So Aponiente began transplanting eelgrass from northern Spain to abandoned salt marshes in coastal Cadiz.
“We’ve seen that just the presence of this plant on the coast in Spain has created habitats out of nothing, in places where there was nothing,” he said.
The transplanted eelgrass beds are now home to seahorses, scallops and other species.
The project is in its early, experimental stages, and much more eelgrass will be necessary before it could be harvested and used in cooking. Still, Martin is optimistic, and he credits the Comcaac for inspiring what could be a sustainable, climate-friendly future food source.
“We haven’t discovered anything,” he said. “They have been our inspiration.”
Pass it on
Back in Punta Chueca, xnois was honored as part of an annual festival in the small coastal town on May 5.
The women and girls who’d spent weeks collecting and processing the eelgrass took to the stage, carrying baskets full of seeds, as a community member recounted the plant's origin story.
“Eelgrass is the primary seagrass for our people, because the Spirit gave us permission to collect it and to care for it so that it would grow here in this channel,” said Rene Montano.
Hundreds of years ago, he said, a being arrived on their shores in a strange boat, scattered eelgrass seeds throughout the channel and taught them the proper way to harvest and eat them.

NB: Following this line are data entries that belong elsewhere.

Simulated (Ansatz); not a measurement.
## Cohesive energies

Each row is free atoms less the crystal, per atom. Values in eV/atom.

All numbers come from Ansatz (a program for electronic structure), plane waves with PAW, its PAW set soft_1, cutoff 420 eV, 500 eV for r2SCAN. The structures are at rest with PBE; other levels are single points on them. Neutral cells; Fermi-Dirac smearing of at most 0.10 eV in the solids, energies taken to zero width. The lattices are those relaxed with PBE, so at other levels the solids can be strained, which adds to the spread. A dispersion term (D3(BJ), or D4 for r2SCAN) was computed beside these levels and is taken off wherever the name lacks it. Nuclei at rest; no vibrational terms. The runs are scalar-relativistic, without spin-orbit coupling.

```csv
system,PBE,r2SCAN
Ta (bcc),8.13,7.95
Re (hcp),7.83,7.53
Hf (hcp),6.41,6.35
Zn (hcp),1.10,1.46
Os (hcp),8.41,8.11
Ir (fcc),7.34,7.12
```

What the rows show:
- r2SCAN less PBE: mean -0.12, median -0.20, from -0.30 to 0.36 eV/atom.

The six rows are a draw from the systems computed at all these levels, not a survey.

That tradition has been passed down for generations. And Molina, who learned to cook xnois from her mother, said that she is are now committed to pass that knowledge on to the others.
“At first, I was really nervous to try to make the things my mother taught me,” she said. “But now I’m very happy, because I’m going to continue to teach our children, and adults, how to prepare this seed.”
That, she said, is how they keep their culture alive.